I spent last weekend in the presence of heroes. The Indianapolis Air Show featured a tent for veteran authors. Visitors got the chance to chat with men who served during World War II, Korea, Vietnam and the Middle East, and get signed copies of their books. I was privileged to be included among them.
Survivors of the USS Indianapolis were there. Edgar Harrell, a marine aboard the ship, wrote, “Out of the Depths,” a moving account of the sinking and the horrors that ensued before the handful of survivors were rescued.
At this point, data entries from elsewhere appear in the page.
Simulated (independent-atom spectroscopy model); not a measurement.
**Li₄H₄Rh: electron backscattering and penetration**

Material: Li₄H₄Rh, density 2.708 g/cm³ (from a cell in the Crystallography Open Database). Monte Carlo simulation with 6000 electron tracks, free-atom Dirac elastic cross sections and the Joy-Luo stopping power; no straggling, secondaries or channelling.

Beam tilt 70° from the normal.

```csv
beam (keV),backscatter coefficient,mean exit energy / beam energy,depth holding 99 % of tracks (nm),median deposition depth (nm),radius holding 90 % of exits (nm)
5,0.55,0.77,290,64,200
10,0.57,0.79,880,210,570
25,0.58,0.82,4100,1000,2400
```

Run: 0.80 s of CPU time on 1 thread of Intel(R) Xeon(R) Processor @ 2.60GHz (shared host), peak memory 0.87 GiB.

Richard Curtis was a fighter pilot who flew P51 Mustangs against the German Luftwaffe. He titled his book, “Dumb But Lucky!” He assured me the title was appropriate.
Matthew Modleski was there. He enlisted in the Air Force out of high school, received a commission and became a fighter pilot. He was awarded the Distinguished Flying Cross, and achieved his dream of flying as a member of the Air Force Thunderbirds. His patriotic book is entitled, “The American Dream … and What We Must Do to Secure Our Children’s Dreams.”
Another veteran wrote about serving as a navy gunner on an aging freighter delivering war supplies to Murmansk in the arctic region of Russia in the early days of World War II. He said their biggest job was chipping ice that threatened to capsize the ship.
On Saturday, a tall, frail man sat at the table and spread out copies of his books. He was Edgar Whitcomb, former Indiana Governor, escapee from Corregidor and round-the-world sailor.
All weekend people stopped by to shake our hands and thank us for our service. Then, there was the man we thanked. He walked quietly up to our tent wearing the Medal of Honor with its distinctive blue ribbon around his neck. Everyone stood and offered him a salute.